But I understand: all the heroism of the nation had been flung into the battlefield, the assembly, and the riot. Who would have been such a dilettante as to write while the others were fighting? Cowards were the only ones who cultivated the arts. But is it not too bad to think that that sublime tempest passed away without leaving the trace of a work which shall live through the centuries?

Fifty years later one man sounded the echo of those first blasts. Michelet, who has transmitted to us not only the story of those heroic times, but the very soul, for it was in him; Michelet, who wrote the history of the Revolution like a man who had really lived through it, carries on, as it were instinctively, the tradition of the People's Theater. He expounded his ideas to his students with his customary eloquence:

"You must all march at the head of the people. Give them that glorious instruction which was the whole education of the cities of antiquity: a theater truly of the people. On the stage of that theater give them their own legends, and show them their own deeds. Nourish the people with the people. … The theater is the most potent agent in education and goes far to establish closer relations between man and man; it is, I think, the fairest hope of our national regeneration. I mean a theater universally of the people, echoing every thought of the people, and extending to every hamlet. … Before I die I wish to see a spirit of national fraternity in the theater … a drama simple and vigorous played throughout the countryside, where the energy of talent, the creative power which lies in the heart, and the youthful imagination of an entirely new people shall do away with mere physical adjuncts, sumptuous stage-settings and costumes, without which the feeble dramatists of this outworn age cannot take a step. … What is the theater? It means the resigning of oneself, the abdication of egotism and aggrandizement in order to assume a better role. Ah, how much we need this! … Come, I beg you, come and find your souls again in the people's theater, in the people themselves."[12]
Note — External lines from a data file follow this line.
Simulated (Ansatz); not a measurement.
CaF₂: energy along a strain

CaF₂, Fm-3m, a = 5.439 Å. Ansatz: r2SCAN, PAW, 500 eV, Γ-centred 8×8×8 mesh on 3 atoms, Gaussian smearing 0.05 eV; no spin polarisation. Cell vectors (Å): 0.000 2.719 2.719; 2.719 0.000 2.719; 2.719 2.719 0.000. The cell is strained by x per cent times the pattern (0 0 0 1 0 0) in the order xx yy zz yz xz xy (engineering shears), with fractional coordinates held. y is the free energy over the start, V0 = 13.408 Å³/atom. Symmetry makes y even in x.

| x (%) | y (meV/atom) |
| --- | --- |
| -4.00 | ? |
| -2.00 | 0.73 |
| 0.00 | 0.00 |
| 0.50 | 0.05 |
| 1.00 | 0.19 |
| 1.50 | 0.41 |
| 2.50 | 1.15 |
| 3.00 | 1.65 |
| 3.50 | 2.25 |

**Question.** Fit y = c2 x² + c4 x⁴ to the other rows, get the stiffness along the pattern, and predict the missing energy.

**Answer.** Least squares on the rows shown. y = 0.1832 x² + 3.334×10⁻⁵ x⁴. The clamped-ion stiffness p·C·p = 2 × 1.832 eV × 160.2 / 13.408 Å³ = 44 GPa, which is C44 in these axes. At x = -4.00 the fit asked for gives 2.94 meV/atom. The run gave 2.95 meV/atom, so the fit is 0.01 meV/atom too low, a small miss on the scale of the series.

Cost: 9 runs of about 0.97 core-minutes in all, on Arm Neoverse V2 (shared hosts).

Michelet suggested certain subjects from our national epic literature which lent themselves to treatment in people's plays: Jeanne d'Arc, La Tour d'Auvergne, Austerlitz; above all, Les Miracles de la Révolution.

It was through Michelet that the artistic ideals of the Revolution and the thinkers of the eighteenth century have come down to those of us who are endeavoring to found a People's Theater.

But other countries have anticipated our efforts. In 1889 a Volkstheater was established in Vienna; it opened with Anzengruber's Der Fleck auf der Ehr! In 1894 Herr Loewenfeld opened the Schiller-Theater in Berlin. A year later it had six thousand subscribers. A company of thirty actors played a repertory of ancient and modern plays: from Calderon and Shakespeare to Ibsen, Dumas fils, and the contemporaries. The theater was so successful that two other Schiller-Theaters were established in the same city.[13]

The art department of the Maison du Peuple of Brussels, which, since 1892 had offered literary and musical entertainments, joined hands in 1897 with the Toekomst (The Future), a Flemish choral and dramatic society, founded in 1883, and instituted a series of performances in the beautiful festival hall of the Maison du Peuple, which holds three thousand people.[14] The plays produced were: The Weavers of Hauptmann, The Power of Darkness of Tolstoy, An Enemy of the People and The Master Builder of Ibsen, Beyond Human Power by Björnson, Dawn by Verhaeren, Philaster, translated from Beaumont and Fletcher by Georges Eekhoud, etc. At Ghent, the Vooruit offered classical concerts on Mardi gras and in 1897 produced Tannhäuser, as a protest against the orgies of the carnival. At Liège, a miner named Alphonse Bechon wrote Le Bribeu socialists ou les Martyrs de l'Ideie, a democratic melodrama, "en treus akes et in apotheose," written in the dialect of the section. This was performed in 1902 at the Maison du Peuple de Flemalle Grande.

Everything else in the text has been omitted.